Tuesday, April 13, 2021

'Courier' is worth admission price


 

Yay!  The movies are back!

It's not the greatest spy movie I've ever seen but it will do in these days of entertainment starvation.  Especially after wasting time and money on the austere, the horrible, the boring Nomadland.

At the same movie house on a Saturday night at the same show time, the audience had swelled to about 25 from the poor audience showing for Nomadland.  

Carla, I think Thor will like The Courier. It's based on a true-life tale of a British spy ring working to obtain Soviet Union  nuclear secrets which preceded the 1962 Cuban Missile Crisis.

Merab Ninidze, left, is Soviet spy, Oleg Penkovsky, who transmits secrets to The Courier, Greville Wynne (Benedict Cumberbatch, right).

Dickie Franks (Angus Wright) and Emily Donovan (Rachel Brosnahan) are wooden and robotic government agents who recruit the where-am-I? salesman Greville Wynne (Benedict Cumberbatch) to transmit secrets from the Soviet Union. 

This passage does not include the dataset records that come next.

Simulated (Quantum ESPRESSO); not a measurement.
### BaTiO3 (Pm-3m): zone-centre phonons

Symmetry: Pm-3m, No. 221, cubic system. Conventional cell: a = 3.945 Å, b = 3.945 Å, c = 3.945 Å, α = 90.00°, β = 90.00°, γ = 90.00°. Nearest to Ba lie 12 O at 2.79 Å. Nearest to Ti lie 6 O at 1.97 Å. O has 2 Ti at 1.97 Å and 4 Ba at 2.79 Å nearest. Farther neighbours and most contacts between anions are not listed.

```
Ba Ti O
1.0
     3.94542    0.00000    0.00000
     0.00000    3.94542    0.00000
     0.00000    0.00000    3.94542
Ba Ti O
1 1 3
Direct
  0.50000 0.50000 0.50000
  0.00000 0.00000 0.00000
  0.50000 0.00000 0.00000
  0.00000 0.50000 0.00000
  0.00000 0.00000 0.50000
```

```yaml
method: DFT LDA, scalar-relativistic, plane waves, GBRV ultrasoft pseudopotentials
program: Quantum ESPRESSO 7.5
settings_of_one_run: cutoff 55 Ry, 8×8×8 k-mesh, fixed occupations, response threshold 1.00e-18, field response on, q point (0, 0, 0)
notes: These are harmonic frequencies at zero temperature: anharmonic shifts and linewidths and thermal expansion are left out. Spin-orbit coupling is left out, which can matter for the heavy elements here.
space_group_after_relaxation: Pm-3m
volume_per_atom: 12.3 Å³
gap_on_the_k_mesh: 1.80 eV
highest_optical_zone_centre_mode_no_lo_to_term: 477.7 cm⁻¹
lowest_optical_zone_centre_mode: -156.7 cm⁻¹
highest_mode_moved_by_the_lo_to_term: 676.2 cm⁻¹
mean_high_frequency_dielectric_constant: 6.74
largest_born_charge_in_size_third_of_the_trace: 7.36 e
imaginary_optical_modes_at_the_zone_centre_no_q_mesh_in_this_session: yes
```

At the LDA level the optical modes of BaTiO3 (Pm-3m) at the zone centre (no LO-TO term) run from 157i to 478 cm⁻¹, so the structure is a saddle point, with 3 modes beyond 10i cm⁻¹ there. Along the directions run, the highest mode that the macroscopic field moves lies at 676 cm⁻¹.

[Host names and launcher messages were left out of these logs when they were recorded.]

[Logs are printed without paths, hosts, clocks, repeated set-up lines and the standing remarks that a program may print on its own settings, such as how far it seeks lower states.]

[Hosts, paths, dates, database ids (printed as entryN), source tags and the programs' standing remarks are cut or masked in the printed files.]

Starting the action is information supplied by Soviet double-agent, Oleg Penkovsky, portrayed by Merab Ninidze who steals the show. Besides Mr. Cumberbatch, he's the only one who legitimately conveys his character with aplomb, however, Vladimir Olegovich Chuprikov does a good job as Nikita Krushchev.  The rest of the cast is generally lifeless.

In another time and place, The Courier likely would not gain as many nods as it is receiving now, but this is now, and not then or when.